We all have them – our guilty music pleasures. The bands we turn down when the phone rings. The CDs we hide in our sock drawers in the hope our kreig mates won’t find them, the MP3’s we store under the codename ‘backup files’ on our iPods.
I’ve brought a few embarrassing albums in my time – Spice Girls, Ricky Martin (I know, I can’t believe it either), and that cute Irish girl band, B*Witched. While we do occasionally drag them out for dancing at random parties, I don’t actually listen to them anymore.
But the songs / bands on this list … I still love them. I know. I’m terrible. Please don’t hurt me.

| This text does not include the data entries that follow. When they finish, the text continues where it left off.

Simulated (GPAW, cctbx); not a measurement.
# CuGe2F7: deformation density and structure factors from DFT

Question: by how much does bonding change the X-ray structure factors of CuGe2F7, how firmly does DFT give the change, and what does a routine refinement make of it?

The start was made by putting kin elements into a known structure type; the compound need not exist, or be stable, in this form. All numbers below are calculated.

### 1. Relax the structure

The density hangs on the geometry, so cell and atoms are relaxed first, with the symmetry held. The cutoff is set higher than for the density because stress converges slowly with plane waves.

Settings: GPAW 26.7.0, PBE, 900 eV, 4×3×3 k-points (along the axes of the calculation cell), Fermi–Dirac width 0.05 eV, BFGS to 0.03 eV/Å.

- 1. The Rasmus. Hot, hot, HOT Finnish beauty Lauri. SIGH. Rasmus love. I will NEVER apologise for loving these guys. CDH hates it when I tell him he looks like Lauri.
- 2. Avril Lavigne. I love her voice. Her new album – The Best Damn Thing – is pretty crap, though. But as far as attitude-girl-pop goes, it ain’t half bad.
3. AFI. I don’t like all of their stuff, but Sing the Sorrow and December Underground are brilliant albums. Their lead singer is butt ugly, but boy can he work it.
4. Incubus. They’ve got this whole Sunday afternoon smooth-as-mustard style.
5. Suzi Quatro. She’s totally rockin’.
6. CDH insists Nick Cave should be on this list. I disagree. Nick Cave is cool. Perhaps my all-consuming obsession with him isn’t, though.
7. The Black Eyed Peas. I can’t explain why “My Humps” makes me want to dance SO MUCH.
8. Shonen Knife. They’re this crazy Japanese all-girl pop band. I’ve been listening to them since the early 90s. They sing about ice-creams and wind-up toys and going for a picnic.
9. Mago de Oz. I do not understand why eveyone hates them. Tin whistle in a metal band? What’s not to love?
10. Manowar. They make me feel all warm and giggly inside.
What are YOUR Embarrassing music loves? C’mon, don’t let me be the only one admitting these horrible, HORRIBLE beasts still get regular air-time in my shitty 90s stereo.